Not even wrong, Fusion Energy at Lawrenceville Plasma Physics
When I was a postgraduate student I published my first scientific paper. I was very worried that the paper would be inaccurate. I spent several months reviewing the content before I finally submitted the work for publication. My supervisor reassured me by saying that there are three types of scientific publications: The ones that are correct, those that are wrong and the remainder – not even wrong. He said as long as your paper belongs to the first two then you are contributing to science.
The recent controversy on the neutrinos travelling faster than the speed of light shows why scientist need to be careful. The leader of the research team, Prof. Antonio Ereditato has quit his post this week after further experiments cast doubts on the original results.
Fusion Energy at Lawrenceville Plasma Physics.

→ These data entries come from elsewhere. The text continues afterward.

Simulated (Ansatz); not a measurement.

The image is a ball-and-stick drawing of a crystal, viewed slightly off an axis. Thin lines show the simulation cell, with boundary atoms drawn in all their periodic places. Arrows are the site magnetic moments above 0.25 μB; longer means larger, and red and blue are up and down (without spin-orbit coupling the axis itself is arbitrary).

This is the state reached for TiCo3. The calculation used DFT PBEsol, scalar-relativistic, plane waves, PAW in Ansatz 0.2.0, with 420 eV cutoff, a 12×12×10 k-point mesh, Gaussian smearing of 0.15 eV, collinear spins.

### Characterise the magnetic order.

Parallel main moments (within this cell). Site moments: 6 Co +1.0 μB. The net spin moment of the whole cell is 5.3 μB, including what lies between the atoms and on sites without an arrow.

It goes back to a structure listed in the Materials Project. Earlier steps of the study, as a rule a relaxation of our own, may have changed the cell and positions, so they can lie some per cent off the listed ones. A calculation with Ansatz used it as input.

I have seen a lot of attention given to the recent reports on the ground breaking experiments at Lawrenceville Plasma Physics. I felt I had to comment. I read the most recent paper by Eric J. Lerner et al– “Theory and Experimental Program for p-B11 Fusion”. J Fusion Energ (2011) 30:367–376. I was left sceptical as the paper was very much in the realm of “not even wrong”. My curiosity was raised and I looked at the references to earlier work by the main author.
“Force-Free Magnetic Filaments and the Cosmic Background Radiation” Eric J. Lerner, IEEE TRANSACTIONS ON PLASMA SCIENCE, VOL. 20, NO. 6, DECEMBER 1992.
It seemed quite a complex paper with a detailed theory and many complex equations. I assumed that it would take me many days, if not weeks to work my way through such a complex paper. To my amazement within an hour, I realised the paper was incomprehensible. Many of the variables were not even defined, something I learned to do as an undergraduate. Some equations even broke simple dimension criteria. How did this get past a referee? It seems to me that Mr lerner was more qualified as a science fiction writer than a scientist.
This brings me back to the faster than light experiments. The lead scientist felt he had to resign because he was wrong. But being wrong is not something that a scientist should have to resign about – unless they deliberately try to mislead.
Being “not even wrong” is worse than being wrong. I am not expecting to see fusion energy from Lawrenceville Plasma Physics, New Jersey, dispite the fanfare.